Artist Annie Collinge essentially brings dolls to life. She finds dolls, photographs them, and then photographs a human subject styled to look exactly like the chosen toy. This series, titled Five Inches of Limbo, is downright eerie, and inspired by the relationships people have with dolls as children. “They are tiny representations of human life that we are meant to care for like they are alive,” Collinge told writer Grace Banks in an interview for her book Play With Me, a collection of interviews and critical writing on contemporary artists using a variety of dolls in their work today.
Whether through Annie Collinge’s work, Elena Dorfman’s Still Lovers series (in which she photographed silicone sex dolls with their owners), or Jordan Wolfson’s exploration of the female cyborg in his piece “Female Figure,” Banks brings together a series of artworks across mediums that use dolls and doll-like figures that redefine not just the female form in art, but the gaze in which the female form is rendered. While doll-focused, Play With Me is ultimately a book about how women artists are reclaiming images of women created under the male gaze, and the ways in which female artists create their own art that center female bodies.
Jezebel interviewed author Grace Banks about her work on the book. Our interview is condensed and edited for clarity.
JEZEBEL: What first drew you to write this book? Why dolls?
GRACE BANKS: I’ve always been interested in the crossover between art and politics, particularly how women artists have always worked prolifically at the intersection of politics and art. And a couple of years ago I kept seeing work that was really utilizing these bold effigies of women’s bodies. The first person I noticed was Laurie Simmons, who has The Love Doll series where she uses a sex doll she bought in Japan. Basically it’s the most bespoke, high-end doll in the world, and it was interesting to [see her] subvert the use of something made for male pleasure or objectification of women’s bodies in a completely different way.

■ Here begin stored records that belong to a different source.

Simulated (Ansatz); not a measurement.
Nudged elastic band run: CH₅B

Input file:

I just kept seeing things popping up and then I kind of broadened out a bit and looked at people who were using mannequins and anything that was an appropriation of the female form to make some kind of political statement. I wanted to bring their work on the commodification of feminism, of gender, and pull it into a mainstream conversation and show that their work wasn’t just like a cutesy niche art movement but actually quite political.
This is a book about dolls and doll-like human forms, but it’s also about the evolution of the female nude in art or this enduring idea of the female muse. In what ways would you say this collection of artists are challenging the history of the nude or the muse in art?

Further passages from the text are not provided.